Report: Closing the expertise gap – How to strengthen civil society’s skills to shape Europe’s tech future
Civil society plays a critical role in making sure technologies are built and used in ways that promote thriving democratic societies. But they need support developing their tech skills to do so.
Indeed Europe’s freshly passed tech regulations are founded on the assumption that civil society will be an investigator and watchdog, scrutinising products and gathering evidence to hold those that build and deploy digital technologies like AI accountable.
Recent civil society research into nudified images of women and children on Grok AI, and gender bias in Facebook job advertising, has led regulators to act, demonstrating how effective civil society can be in practice. But too few organisations have the skills and capacity to take on this work.
Groups need expertise and capacity to understand, interrogate and challenge the technologies that affect the communities they represent. Which is why the European AI & Society Fund and Civitates – two philanthropic initiatives that together fund over 80 organisations working on technology in Europe – conducted this research to identify what it would take to properly equip civil society to play this role.
The report recommends:
1. The European Union should provide accessible, flexible and long-term funding through the forthcoming Multiannual Financial Framework (MFF) and redistribute Digital Services Act (DSA) fees and fines so that civil society has the technical capacity to support effective accountability through European legislation. National governments should also make public funds available.

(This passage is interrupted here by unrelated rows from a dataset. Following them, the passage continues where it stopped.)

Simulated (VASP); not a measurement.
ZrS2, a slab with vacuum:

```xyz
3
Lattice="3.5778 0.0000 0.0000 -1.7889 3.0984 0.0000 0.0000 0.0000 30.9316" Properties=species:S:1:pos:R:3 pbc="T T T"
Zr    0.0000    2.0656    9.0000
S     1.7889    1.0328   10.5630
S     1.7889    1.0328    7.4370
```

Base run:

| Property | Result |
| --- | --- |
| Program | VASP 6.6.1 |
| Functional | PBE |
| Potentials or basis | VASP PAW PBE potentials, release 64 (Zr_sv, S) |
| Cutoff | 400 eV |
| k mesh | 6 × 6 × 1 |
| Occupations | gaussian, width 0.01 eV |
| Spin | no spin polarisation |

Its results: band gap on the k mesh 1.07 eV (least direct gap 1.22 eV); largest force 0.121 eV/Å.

2. Philanthropy should replicate successful initiatives in the US by targeting resources to fund multi-disciplinary coalitions in Europe, bringing technologists and civil society together.
3. Civil society organisations should leverage existing resources from their funders to acquire tech skills and build organisational practices that can help technologists to thrive.
4. Technologists can use their skills to support public interest organisations and join values-driven coalitions working to shape the policy field.